Atanu Pati studies animal behavior at Pandit Ravishankar Shukla University in Raipur in central India. 

He and his colleagues wanted to find out just how many cows lived on the streets of Raipur. So they took a census. They divided the city into 163 grids, each consisting of one square kilometer. Then they randomly selected 20 of those grids and started counting. 

“We used two methods: one is a direct head count.”

The other was photographic: they’d take pictures in those same grids over a few days and count the cows they may have missed. 

By studying those slices of the city, they extrapolated the bovine population of Raipur to be about 35,000—or at least one street cow for every 54 human residents. The details appear in the journal PLOS ONE. [Bhupendra Kumar Sahu et al., A population estimation study reveals a staggeringly high number of cattle on the streets of urban Raipur in India]
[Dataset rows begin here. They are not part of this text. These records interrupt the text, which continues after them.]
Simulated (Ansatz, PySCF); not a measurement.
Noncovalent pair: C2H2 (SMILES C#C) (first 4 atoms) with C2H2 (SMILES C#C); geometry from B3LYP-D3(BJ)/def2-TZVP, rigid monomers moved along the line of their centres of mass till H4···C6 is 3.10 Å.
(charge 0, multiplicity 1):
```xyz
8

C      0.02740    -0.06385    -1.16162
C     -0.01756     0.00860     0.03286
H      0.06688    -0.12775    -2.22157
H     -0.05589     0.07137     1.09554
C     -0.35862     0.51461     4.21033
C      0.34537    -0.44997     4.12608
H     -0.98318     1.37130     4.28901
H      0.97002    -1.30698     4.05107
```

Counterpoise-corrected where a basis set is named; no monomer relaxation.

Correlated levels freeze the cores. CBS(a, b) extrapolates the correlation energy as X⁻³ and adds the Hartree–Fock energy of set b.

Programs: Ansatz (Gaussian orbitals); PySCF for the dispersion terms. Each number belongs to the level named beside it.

The researchers write that the cattle head count is a first step to, quote, “mitigate the cattle menace on the street.” Next, Pati says, they’ll share their findings with the city government. And since many of the cows do have owners, who bring them in to milk, he said the city may try to encourage people to keep a tighter leash on their livestock.

“This is one thing. And the other thing is that: Suppose the cows are ownerless—they don't have an owner. Then they will try to rehabilitate them in some places where they can provide food and everything.”

He says they’ll continue counting in other Indian cities, too—if they can rustle up the funding.